• Spice Diana criticizes the Shs5bn pledge given to bloggers and TikTokers after meeting President Museveni.
  • She says key issues like lifting the Facebook ban and improving monetization for creatives were ignored.
  • The singer urges government to streamline Uganda’s creative industry so artists can earn sustainably from their work.

Ugandan singer Spice Diana has expressed frustration with the recent meeting between bloggers, TikTokers and President Yoweri Kaguta Museveni, where the creatives reportedly received a pledge of Shs5 billion to support their work.

Spice Diana said she was disappointed by the issues raised during the engagement, noting that some of the most pressing challenges affecting content creators were not addressed.

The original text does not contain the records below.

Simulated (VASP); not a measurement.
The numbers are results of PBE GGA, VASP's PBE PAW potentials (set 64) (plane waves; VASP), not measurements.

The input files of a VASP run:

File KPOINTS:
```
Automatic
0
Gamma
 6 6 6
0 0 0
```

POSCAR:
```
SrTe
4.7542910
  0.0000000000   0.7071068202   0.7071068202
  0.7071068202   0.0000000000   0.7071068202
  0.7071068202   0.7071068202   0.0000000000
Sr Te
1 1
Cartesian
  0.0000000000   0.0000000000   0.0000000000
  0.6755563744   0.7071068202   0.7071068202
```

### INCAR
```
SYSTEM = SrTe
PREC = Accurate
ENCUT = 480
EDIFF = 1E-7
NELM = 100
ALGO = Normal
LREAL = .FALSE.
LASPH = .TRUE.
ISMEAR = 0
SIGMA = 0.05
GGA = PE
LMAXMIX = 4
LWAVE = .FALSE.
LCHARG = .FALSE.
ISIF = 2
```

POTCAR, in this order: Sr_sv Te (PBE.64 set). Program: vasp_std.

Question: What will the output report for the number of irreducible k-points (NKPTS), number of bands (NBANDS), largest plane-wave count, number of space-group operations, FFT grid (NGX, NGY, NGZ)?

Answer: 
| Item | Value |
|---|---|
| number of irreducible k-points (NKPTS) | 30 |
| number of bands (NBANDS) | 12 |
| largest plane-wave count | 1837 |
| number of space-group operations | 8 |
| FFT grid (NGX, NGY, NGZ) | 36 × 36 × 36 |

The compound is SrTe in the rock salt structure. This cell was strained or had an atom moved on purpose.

According to the singer, she expected influencers and bloggers to push for structural changes that would benefit the entire creative industry rather than focusing on short-term financial support.

“I expected some of them to raise issues like the government lifting the ban on Facebook because it affects our work directly,” Spice Diana said.

She explained that before Ugandans were required to use VPNs to access Facebook, her posts would easily attract over a million views. However, engagement dropped significantly after the restrictions were introduced, making it harder for creatives to earn from their content.

“Before the Facebook ban, I would get over a million views on my posts. Now it’s very difficult because people have to use VPNs,” she added.

Spice Diana argued that instead of offering handouts, the government should focus on streamlining the creative industry so artists, influencers and digital creators can earn sustainable incomes from their work.

She pointed to neighboring Kenya as an example where creatives are able to generate better income from platforms like YouTube compared to Uganda.

While she admitted that she sometimes chooses to stay quiet on certain matters as she grows older, the singer insisted that authorities must do more to organize and support the creative sector.